Exploring the Great Lake of Knowledge

Should we generalize or specialize?

What if there was a sixth Great Lake? Beyond Michigan, Huron, Erie, Ontario, and Superior imagine you visited the Great Lake of Knowledge. You see waves going on for miles from your place on the beach, and you wonder what dwells along the shoreline or lurks beneath the surface. How would you explore this lake?

The Generalist

You might hop in a boat to survey the shoreline if you have a pioneering spirit.

Early explorers traversed land and sea to discover new territory, just as early pioneers in the arts & sciences developed new fields of study. Entrepreneurs carve new businesses from scratch, going from zero to one to establish baselines for future growth—building a product, finding customers, and establishing operations.

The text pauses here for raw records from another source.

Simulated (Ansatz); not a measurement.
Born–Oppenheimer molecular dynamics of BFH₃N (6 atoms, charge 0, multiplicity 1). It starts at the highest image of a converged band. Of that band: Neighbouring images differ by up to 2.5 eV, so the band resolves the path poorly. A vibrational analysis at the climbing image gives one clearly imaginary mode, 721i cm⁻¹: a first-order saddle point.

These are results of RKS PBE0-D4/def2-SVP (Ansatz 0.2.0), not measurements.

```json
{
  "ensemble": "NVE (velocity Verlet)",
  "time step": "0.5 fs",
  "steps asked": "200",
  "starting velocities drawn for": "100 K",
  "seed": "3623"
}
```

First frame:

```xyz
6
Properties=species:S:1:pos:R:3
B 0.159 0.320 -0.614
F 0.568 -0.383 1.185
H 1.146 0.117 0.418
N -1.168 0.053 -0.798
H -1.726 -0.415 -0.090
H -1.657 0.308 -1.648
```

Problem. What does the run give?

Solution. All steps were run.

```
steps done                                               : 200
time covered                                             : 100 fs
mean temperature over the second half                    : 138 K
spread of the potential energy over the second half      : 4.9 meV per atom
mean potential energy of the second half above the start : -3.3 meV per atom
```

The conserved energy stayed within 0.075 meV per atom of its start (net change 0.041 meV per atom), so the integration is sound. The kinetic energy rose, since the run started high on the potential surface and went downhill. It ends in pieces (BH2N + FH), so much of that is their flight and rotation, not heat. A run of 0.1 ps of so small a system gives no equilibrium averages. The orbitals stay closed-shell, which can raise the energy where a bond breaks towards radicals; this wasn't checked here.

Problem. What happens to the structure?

Generalists skim a large surface area. They have breadth.

Some generalists consider themselves “Renaissance men,” a nod to 15th-century Italians like Leonardo da Vinci, who had a breadth of skills in painting, science, music, invention, and writing. However, 1400s Italy was a very different time than today. During this period, educated men had few contemporaries with equivalent education and resources. Due to this shortage of educated people, Renaissance men had a lot of unclaimed intellectual territory to explore, so it made sense to dabble and still make meaningful progress in several newly defined fields.

Things are different today—most people are literate, and many fields & industries have formed a deep corpus of knowledge. So, a true “jack of all trades” can never master anything since the bar for mastery is much higher than in Renaissance Italy.

That’s not to say a breadth of knowledge is useless—it’s just “high level,” and high-level knowledge is a commodity in the Information Age. Plus, the pursuit of breadth alone misses out on the richness of life.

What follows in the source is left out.